Bugs and User Practice

Wouter points out a mistake in one of my blog posts which was based on old data [1]. My original post was accurate for older distributions of Linux but since then the bug in question was fixed.

Normally when writing blog posts or email I do a quick test before committing the text to avoid making mistakes (it’s easy to mis-remember things). However in this case the bug would dead-lock machines which made me hesitant to test it (I didn’t have a machine that I wanted to dead-lock).

There are two lessons to be learned from this. The most obvious is to test things thoroughly before writing about them (and have test machines available so that tests which cause service interruption or data loss can be performed).
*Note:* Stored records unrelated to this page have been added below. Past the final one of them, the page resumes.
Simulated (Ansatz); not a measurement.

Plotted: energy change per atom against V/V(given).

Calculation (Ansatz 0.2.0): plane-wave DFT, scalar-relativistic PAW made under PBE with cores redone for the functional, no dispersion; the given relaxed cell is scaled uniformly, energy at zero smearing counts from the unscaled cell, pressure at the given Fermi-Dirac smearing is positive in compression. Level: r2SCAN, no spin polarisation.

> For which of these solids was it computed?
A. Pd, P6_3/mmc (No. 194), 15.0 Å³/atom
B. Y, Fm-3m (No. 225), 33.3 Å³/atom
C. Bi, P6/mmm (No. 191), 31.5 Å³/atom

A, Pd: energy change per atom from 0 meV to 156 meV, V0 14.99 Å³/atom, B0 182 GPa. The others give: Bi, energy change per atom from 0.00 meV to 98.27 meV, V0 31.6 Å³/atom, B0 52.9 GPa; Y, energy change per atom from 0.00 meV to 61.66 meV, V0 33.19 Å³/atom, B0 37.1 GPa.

The next lesson is that when implementing software you should try not to have limitations that will affect user habits in a bad way. In the case of LVM, if the tool lvetend had displayed a message such as “Resizing the root LV would dead-lock the system, until locking is fixed such requests will be rejected – please boot from a rescue disk to perform this operation” then I would have performed a test before writing the blog post (as it would be a harmless test to perform). Also on occasion when I really wanted to resize a root device without a reboot I would have attempted the command in the hope that LVM had been fixed.

A bug that deadlocks a system is one that will really have an adverse affect on users, both their habits in future use, and the probability of them using the software in future. A bug (or missing feature) that displays a warning message will have much less of a problem.

From now on I will still be hesitant in using lvextend on a LV for a root filesystem on any machines other than the very latest for fear that they will break. The fact that lvextend will sometimes work on the root filesystem and sometimes put the machine offline is a serious problem that impacts my use of that feature.

Most people won’t be in a position to have a bug or missing feature that deadlocks a system, but there are an infinite number of ways that software can potentially interrupt service or destroy data. Having software fail in a soft way such that data is not lost is a significant benefit for users and an incentive to use such software.

I’ve put this post in the WTF category, because having a dead-lock bug in a very obvious use-case of commonly used software really makes me say WTF.

3 comments to Bugs and User Practice

  • Whenever I write “instructional” posts, I always try to use first person, and refrain from telling or recommending what others should do. For example, instead of writing:

    “You can re-size your monitor screen with a sledgehammer…”

    I try to phrase it like:

    “I was able to re-size my monitor with a sledgehammer, but the results were not optimal”

    Its difficult to make sure that everything technical works in every situation for everyone. Most of my blog posts are notes I take for my own use which I then share with others. In situations where there is a lot at stake, I try to give some warning about the gravity of the steps.

  • “However in this case the bug would dead-lock machines which made me hesitant to test it (I didn’t have a machine that I wanted to dead-lock).”

    Qemu (or KVM if you have the right hardware) is your friend.

    (Currently debugging a kernel crasher in a multi-node cluster of Qemu images running on my desktop).

  • etbe

    John: You are correct. But the way I set things up is that I don’t use LVM in DomU’s – the Dom0 manages the storage. So I would have had to create a DomU and install LVM, it’s not impossible (as it’s not impossible for me to grab one of the spare machines that’s in my computer room, take a blank hard drive from the pile, and do a fresh install), but it’s more effort and I got a bit lazy.